Asian stocks advanced for the first time in three days after commodity prices increased and Citigroup Inc. reported profit that exceeded analysts’ estimates, boosting the outlook for corporate earnings.
Mitsubishi UFJ Financial Group Inc., Japan’s biggest lender, gained 1.3 percent. Westpac Banking Corp., Australia’s second- biggest bank, rose 1.3 percent. Nintendo Co., the world’s largest maker of video-game players, climbed 1.5 percent after JPMorgan Chase & Co. recommended investors buy the stock. Inpex Corp., Japan’s biggest energy explorer, increased 1 percent.
“Market sentiment is improving,” said Fumiyuki Nakanishi, a strategist at Tokyo-based SMBC Friend Securities Co. “Expectations for corporate earnings in the financial sector are rising after the better-than-expected results at Citigroup.”

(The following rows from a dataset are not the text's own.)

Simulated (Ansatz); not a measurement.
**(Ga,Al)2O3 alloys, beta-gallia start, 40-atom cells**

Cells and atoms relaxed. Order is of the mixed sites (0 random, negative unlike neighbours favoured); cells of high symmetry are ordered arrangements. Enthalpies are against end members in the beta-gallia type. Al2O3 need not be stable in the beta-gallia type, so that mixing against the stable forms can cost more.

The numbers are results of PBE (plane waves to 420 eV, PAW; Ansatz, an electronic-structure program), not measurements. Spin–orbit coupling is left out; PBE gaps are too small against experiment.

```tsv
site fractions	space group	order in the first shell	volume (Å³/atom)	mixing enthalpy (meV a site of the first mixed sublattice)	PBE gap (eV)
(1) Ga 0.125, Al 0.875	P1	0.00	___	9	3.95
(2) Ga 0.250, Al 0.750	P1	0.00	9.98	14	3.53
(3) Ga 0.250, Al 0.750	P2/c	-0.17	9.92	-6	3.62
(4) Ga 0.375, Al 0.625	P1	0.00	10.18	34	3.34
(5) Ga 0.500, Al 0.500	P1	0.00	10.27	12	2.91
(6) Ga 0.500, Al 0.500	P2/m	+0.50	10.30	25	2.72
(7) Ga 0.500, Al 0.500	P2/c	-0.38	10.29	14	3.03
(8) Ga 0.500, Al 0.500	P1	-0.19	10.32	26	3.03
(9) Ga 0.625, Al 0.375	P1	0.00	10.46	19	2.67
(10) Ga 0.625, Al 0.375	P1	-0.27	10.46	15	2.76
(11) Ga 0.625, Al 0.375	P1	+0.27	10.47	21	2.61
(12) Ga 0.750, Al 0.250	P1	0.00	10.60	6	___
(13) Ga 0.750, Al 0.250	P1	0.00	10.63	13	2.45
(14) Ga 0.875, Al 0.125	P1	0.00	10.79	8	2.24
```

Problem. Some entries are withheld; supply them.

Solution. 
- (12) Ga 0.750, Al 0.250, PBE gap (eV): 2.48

The MSCI Asia Pacific Index gained 0.5 percent to 131.04 as of 9:32 a.m. in Tokyo. The measure completed its seventh weekly advance last week, the longest winning streak since 2006, on speculation growth in corporate profits will weather Europe’s debt crisis, Chinese steps to curb property-price inflation and concern about the pace of the U.S. economic rebound
Japan’s Nikkei 225 Stock Average rose 0.7 percent. Korea’s Kospi Index gained 0.2 percent. Australia’s S&P/ASX 200 Index climbed 0.6 percent today.
Futures on the Standard & Poor’s 500 Index slid 0.3 percent. The gauge rose 0.7 percent yesterday in New York to the highest level since May 3 following Citigroup’s results and as an unexpected drop in U.S. industrial production added to signs the Federal Reserve will help fuel the economic recovery.
Output at factories, mines and utilities fell 0.2 percent in September, according to figures from the Fed, the first decline since the recession ended in June 2009.